Sunday, September 9, 2012

Where's Home and What are You?

If you find this question difficult to answer, you may be a TCK (Third Culture Kid) or CCK (Cross Culture Kid).


I recently saw a video about TCK, and it became a language which expressed a lot of how I often feel as an individual.  I thought I should share this with those who have grown up in a multicultural environment (or is raising children in such environment) in case you may find some of these learning relevant and interesting as well.


Here are some excerpts from Dr. Ruth E. Van Reken's book: Third Culture Kids: Growing Up Among Worlds

TCKs are blessed with quite a few gifts:
1. Highly mobile and independent
2. Easily adaptable and keenly aware of his/her surrounding
3. Speak multiple language and ability to think "outside the box"
All of these traits can contribute greatly to TCK's success as an adult.

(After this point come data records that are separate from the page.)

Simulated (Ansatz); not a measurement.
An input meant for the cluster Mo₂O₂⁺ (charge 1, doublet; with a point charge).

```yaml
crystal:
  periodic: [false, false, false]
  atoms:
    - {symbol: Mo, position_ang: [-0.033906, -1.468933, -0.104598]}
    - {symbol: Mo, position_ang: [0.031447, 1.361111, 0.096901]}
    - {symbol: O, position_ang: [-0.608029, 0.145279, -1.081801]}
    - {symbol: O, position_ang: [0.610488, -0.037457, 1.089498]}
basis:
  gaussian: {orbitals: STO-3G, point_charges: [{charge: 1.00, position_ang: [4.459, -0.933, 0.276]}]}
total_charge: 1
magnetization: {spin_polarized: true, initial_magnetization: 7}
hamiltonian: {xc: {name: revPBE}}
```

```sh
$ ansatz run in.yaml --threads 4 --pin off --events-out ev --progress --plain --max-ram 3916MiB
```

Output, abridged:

However, frequently uprooting oneself and resettling elsewhere also created some challenges for TCKs, as they often have:
1. Feeling of isolation or guardedness in forming close relationships: "for many TCKs, the pain of losing so many relationships in their lives results in a certain guardedness in future relationships. Consciously we long for the very intimacy we unconsciously run away from for fear of one more loss.  Positive independence can become isolation where we refuse to need others, likely for fear of losing them anyway in the end."
2. ”Itchy feet”…the rootless and restless syndrome. “There” is always better than “here”, also allows us to "run away" from forming close relationships
3. May not deal well with conflicts. It is always been easier to “outwait” them, knowing another move is soon coming, then to deal productively with them.

Sounds familiar?  Don't worry, there's a solution.  Van Reken (a TCK herself) discuss at length the important need for TCKs to have a process to deal with "grief", apparently this is the cause for a lot of the challenges mentioned above.  According to Van Reken, "each time we transition to a different environment, we experience a sense of loss because we (or the others) are leaving, even though the transition also involves the gain of what we will encounter on the other side. The main issue, however, isn’t the loss. That is part of life. But often our losses have not been validated (as the loss coming from a relative’s death might be validated) or we had no way that we knew of to deal with these losses as they happened. For that reason, the effects of them accrue. We can anesthetize ourselves to the conscious pain for quite awhile using the various responses we do but eventually they catch up with us. Meanwhile, our very reactions to try to avoid feeling this pain have often resulted in our pushing others away and we only increase our ultimate pain."  This is why, it's important to deal with those "losses" even if it has been a long time since.

For me, the biggest takeaway is that there are always two sides to a coin.  Having the opportunity to be exposed to different culture and developing a broader world view is definitely a blessing in my opinion; however, in exchange, we have to accept the certain "side effects" from the constant movement that allowed us to see the world.  As long as we recognize it, understand its root, and learn to accept / deal with it, we can live our lives to the fullest and get the best of both worlds!